The Blue Rider

Frühe Bilder




Wassily Kandinsky read law and economics before moving to Munich in 1896, when he was thirty years old, to study painting. He began with a four-year course of training at Anton Ažbe’s private painting school. In 1900, he became Franz von Stuck’s student at the Academy for one year; in 1901, he joined other progressively minded members of the Schwabing scene to found the artists’ association Phalanx, which held exhibitions and operated an art school. In early 1902, Gabriele Münter enrolled in his class. The two became a couple one year later; in 1904, out of consideration for Anya Shemiakina, to whom Kandinsky was still married, the two adopted an itinerant lifestyle that took them to Holland, Tunis, Dresden, and Rapallo, among other places; in 1906 – 07, they spent a year in Paris. During those years, Münter and Kandinsky primarily created small-format nature studies in a post-Impressionist style, using the palette knife and working en plein air. Kandinsky also produced an entirely separate oeuvre of works featuring nostalgic Old Russian motifs, mosaic-like colorful pictures into which he integrated aspects of Symbolism and Jugendstil, among other influences. In 1908, Kandinsky and Münter returned to Munich and resolved to stay.
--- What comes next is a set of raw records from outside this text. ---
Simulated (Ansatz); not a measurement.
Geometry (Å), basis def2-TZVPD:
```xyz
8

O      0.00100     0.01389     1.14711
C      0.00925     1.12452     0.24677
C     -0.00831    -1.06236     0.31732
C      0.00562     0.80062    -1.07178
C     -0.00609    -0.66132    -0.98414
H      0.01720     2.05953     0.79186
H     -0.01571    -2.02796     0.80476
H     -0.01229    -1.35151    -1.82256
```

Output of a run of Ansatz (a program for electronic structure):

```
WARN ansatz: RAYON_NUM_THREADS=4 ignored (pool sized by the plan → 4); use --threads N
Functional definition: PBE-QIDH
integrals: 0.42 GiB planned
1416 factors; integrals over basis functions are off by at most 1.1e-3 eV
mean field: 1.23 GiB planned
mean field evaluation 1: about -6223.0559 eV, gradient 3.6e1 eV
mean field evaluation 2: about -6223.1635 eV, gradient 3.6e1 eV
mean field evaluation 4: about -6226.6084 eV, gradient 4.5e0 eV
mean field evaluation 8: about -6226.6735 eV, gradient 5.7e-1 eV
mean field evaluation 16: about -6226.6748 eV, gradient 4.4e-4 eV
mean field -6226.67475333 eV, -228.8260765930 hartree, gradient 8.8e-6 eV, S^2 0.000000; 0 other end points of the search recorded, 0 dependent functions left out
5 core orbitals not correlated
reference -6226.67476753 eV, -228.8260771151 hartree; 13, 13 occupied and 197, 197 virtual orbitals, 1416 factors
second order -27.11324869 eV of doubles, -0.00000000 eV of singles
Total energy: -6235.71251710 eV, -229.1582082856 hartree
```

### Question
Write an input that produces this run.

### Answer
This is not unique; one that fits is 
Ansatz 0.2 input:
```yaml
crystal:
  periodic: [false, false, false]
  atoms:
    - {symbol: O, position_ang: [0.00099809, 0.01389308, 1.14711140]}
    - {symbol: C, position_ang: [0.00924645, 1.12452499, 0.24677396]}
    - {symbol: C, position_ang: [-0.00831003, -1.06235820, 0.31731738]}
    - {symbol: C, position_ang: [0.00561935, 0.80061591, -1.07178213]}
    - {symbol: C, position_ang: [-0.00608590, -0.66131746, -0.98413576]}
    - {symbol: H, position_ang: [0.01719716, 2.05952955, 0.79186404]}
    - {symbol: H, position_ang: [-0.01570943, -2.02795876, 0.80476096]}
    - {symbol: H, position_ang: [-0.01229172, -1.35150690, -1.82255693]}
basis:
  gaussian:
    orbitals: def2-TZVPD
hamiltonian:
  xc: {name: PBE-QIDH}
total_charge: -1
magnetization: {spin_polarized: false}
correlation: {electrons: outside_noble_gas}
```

Alexej Jawlensky had met the painter Marianne von Werefkin at the St. Petersburg Academy of Art, and she became his companion of many years. In 1896, the couple moved to Munich, where they were introduced to Kandinsky. They rented two spacious adjoining apartments on Schwabing’s Giselastraße which quickly became known as the “Salon of the Giselists,” where many progressively minded artists and visiting Russian colleagues gathered. Between 1903 and 1907, they went on several extended trips to France, where they were profoundly impressed by the paintings of Vincent van Gogh, Paul Gauguin, and Henri Matisse.